A Dubai princess who has been the subject of concern from a United Nations panel after being seized trying to flee the sheikhdom in 2018 appeared in a social media post early Monday that described her as being in Spain on a “European holiday.”
An Instagram image published by a woman identified in British media as former Royal Navy member Sioned Taylor shows Sheikha Latifa bint Mohammed Al Maktoum at Adolfo Suárez Madrid–Barajas Airport.
Taylor's caption, punctuated by a smiley face emoji, read: “Great European holiday with Latifa. We’re having fun exploring!" Comments by Taylor acknowledged the location of the image, which match other images of the airport.
Asked about Sheikha Latifa, Taylor wrote in another comment “she is great” with a thumbs-up emoji.
Taylor, the United Arab Emirates' embassies in London and Madrid, as well as the government's Dubai Media Office, did not immediately respond to requests for comment Monday from The Associated Press.
Taylor posted images of Sheikha Latifa in May at two local Dubai malls as well.
The photos’ pedestrian captions belie the fact that United Nations experts and human rights activists had called on Dubai’s ruler, Sheikh Mohammed bin Rashid Al Maktoum, to provide information on his daughter.
Sheikha Latifa, 35, had tried to flee the country in 2018 only to be detained by commandos in a boat off India.
Videos released in February by the BBC had Sheikha Latifa describing herself as being in a villa that “has been converted into a jail.”
The dramatic would-be sea escape and its aftermath intruded into the carefully controlled image maintained by the family of Sheikh Mohammed, who is believed to have several dozen children from multiple wives. Some of his sons and daughters figure prominently in local media and online, but others are rarely seen.

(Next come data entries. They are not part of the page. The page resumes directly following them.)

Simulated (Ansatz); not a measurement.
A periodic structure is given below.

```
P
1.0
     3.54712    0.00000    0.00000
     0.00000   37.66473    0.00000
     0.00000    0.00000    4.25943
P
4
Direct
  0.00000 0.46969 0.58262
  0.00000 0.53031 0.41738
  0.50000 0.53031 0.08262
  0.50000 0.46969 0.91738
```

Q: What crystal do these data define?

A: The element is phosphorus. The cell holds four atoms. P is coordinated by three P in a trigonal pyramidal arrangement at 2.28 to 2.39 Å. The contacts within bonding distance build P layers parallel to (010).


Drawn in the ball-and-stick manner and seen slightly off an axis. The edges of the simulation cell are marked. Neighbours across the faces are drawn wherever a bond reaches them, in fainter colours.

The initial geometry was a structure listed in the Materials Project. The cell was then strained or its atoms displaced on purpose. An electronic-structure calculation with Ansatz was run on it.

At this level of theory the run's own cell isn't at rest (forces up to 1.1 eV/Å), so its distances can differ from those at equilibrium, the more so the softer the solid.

Sheikh Mohammed’s family life again became a public matter in 2020. Then, a British judge ruled the sheikh had conducted a campaign of fear and intimidation against his estranged wife and ordered the abduction of two of his daughters, one of them Sheikha Latifa. The ruling came in a custody battle between Sheikh Mohammed and his estranged wife Princess Haya, the daughter of the late King Hussein of Jordan.
Sheikh Mohammed also serves as the vice president and prime minister of the hereditarily ruled United Arab Emirates, a federation of seven sheikhdoms on the Arabian Peninsula.